Visual Art 4-6-2022

For What It’s Worth: A Budding Artist’s Guide to Selling Your Art—Or Not

Should artists treat their work as a business? What does it mean to find success? How can artists find genuine fulfillment?

Person stands with hands on hips behind a table with artwork on display.
1Rachele Krivichi. Photo courtesy the artist.

For most of my life—until recently—I was too afraid to try to become a “real” artist. When I say “real,” I mean an artist who sells their work. This is what I’d been told was the goal of making art, mostly since my art school days. I was afraid to do this because I didn’t think I could do it. I’d always thought other people who were “making it” in their careers knew some kind of secret I didn’t, that selling art was for them and not for me because I wasn’t good enough. Something along those lines.

It’s not that I didn’t make art regularly in my little home studio, or that I hadn’t always told people I was an artist, even since I was a little kid. It’s just that I didn’t think I had the gumption to build what other artists had. A name? Recognition? An Instagram page? So, last year, I decided it was time to try to become what was always lurking below the surface of my desires but never quite fully realized: a Real Artist. I was 31. I guess you could say I’m a late bloomer, considering there are people much younger than I am who are “making it” as artists.

Getting my foot in the door wasn’t as hard as I thought it would be. I made an Instagram page, made some prints of my work, bought a folding table for setting up at art shows, made some business cards, and submitted to galleries. Instagram: Check. Sell prints: Check. Gallery: Check. In the span of about four months, I had a bank account with the name Rachele Krivichi Art that had money in it, got some more ticks on my resume, had a few requests for commissions, and showed some work. The plaque that read “Real Artist” was probably on its way in the mail, I figured. It just hadn’t arrived yet.

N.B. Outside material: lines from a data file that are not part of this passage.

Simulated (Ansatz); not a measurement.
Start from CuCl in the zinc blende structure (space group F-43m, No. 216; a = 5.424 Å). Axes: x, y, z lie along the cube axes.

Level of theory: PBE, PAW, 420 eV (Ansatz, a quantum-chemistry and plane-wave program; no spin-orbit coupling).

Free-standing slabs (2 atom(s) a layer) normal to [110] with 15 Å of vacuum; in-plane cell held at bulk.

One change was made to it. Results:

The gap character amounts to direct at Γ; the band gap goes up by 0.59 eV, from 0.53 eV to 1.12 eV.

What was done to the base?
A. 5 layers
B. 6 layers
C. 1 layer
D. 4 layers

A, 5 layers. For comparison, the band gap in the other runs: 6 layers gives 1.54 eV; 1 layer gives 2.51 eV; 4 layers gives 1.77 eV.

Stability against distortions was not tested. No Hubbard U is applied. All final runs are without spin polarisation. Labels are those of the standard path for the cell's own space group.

Another surprising facet to all of this was that I didn’t feel much different. The sales, the bank account, and the business cards had their own, short-lived satisfaction. But all this time I’d been looking at those people who were already doing it and thought, “Wow, they must be so happy. Being an artist must be the best thing you can possibly be.” With the tiny taste I got of being a Real Artist, what I felt, mostly, was…the same as before. As it turns out, I might have been a real artist all along.

With this realization, I wasn’t quite sure what the next step in my art career should be.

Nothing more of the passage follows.